At the risk of presenting further brown gack, I offer my...
Easy All-Vegetable Curry
Ingredients
The ingredients are not critical - you can use pretty much any and all vegetables, as long as you make allowance for cooking time. Here is a suggestion for roughly 5 litres of curry (which I freeze in 20 portions).
Core ingredients (highly recommended)
- A little oil to fry the onions & garlic
- 2 or 3 onions, chopped finely
- Quarter to half a bulb of garlic, chopped finely
- fresh ground black pepper
- 1 small jar (283g) of Patak's Madras curry paste
- 3 tins of chopped tomatoes
- Some concentrated tomato puree
The curry paste is most important. It should be 'curry paste', not 'curry sauce'. It contains lots of nice spices in the correct proportions and ground into in an oily mush, which saves us having to sort out a dozen spices ourselves. I use the Indian curry paste, but there is also Thai curry paste. In the UK, it seems the Indian paste is oil based, while the Thai paste is water based. Both these are different to 'curry sauce' which is a less concentrated, heat-and-serve solution. Curry paste requires cooking to make the spices edible.
Variable ingredients (can be adjusted widely)
Any veg, such as:
- 1 large baking potato
- 1 or 2 large carrots
- 2 sticks celery
- 1 tin kidney beans
- 3 tins mixed beans (in spicy/tomato/no sauce)
- 1 large tin spinach puree
- 1 or 2 other tins (there are so many other types of beans. I've also used sweetcorn.)

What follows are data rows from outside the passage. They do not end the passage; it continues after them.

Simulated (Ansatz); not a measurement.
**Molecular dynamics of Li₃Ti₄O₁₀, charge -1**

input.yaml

- A sweet pepper or two (red, green, yellow and/or orange)
- 6 to 8 small mushrooms
(In the past I have also used swede, cauliflower, leek, broccoli, parsnip, beetroot; really, anything available. All veg is chopped up. The harder it is, the smaller the pieces should be, in an effort equalise cooking time). As a guide, potato might end up in quarter-inch cubes, with some bits smaller than that.
Optional:
Method
I normally cook all this in a single 5 litre saucepan with a flat, heavy bottom. Chop all the hard vegetables before starting cooking. Start by frying the garlic and onion in the oil. When they have softened and are getting slightly translucent, add the black pepper and curry paste. If this were a meat curry, you'd add the meat now and continue to fry while the meat sealed. Now add the tins of chopped tomatoes - this provides the juice that everything else will cook in. Tomato puree can go in now, or wait until later and judge the taste.
Turn the heat down, keeping the mixture simmering as you add the hard and then medium vegetables, chopped finely. Mix well into the curry & tomato sauce. If it starts to get too dry to cook (also risks sticking/burning), then add more tinned tomatoes or a glass of red wine.
Once the hard vegetables are in, keep simmering and occasionally mixing until they are half to three-quarters cooked. Now add the tinned veg (which is cooked anyway; really we're just heating it and getting some spices in) and the fruit. Keep heating and occasionally mixing.
Check the hard veg again. If it's nearly done, add the soft veg (sweet peppers and mushrooms) These should not be heated much, or they will be destroyed.
When it's all hot - tada: all done.
Serving
Can be served with rice, pasta, chapatis, wholemeal bread or as a topping for jacket potatoes. Or freeze in 250ml portions for later quick dinners.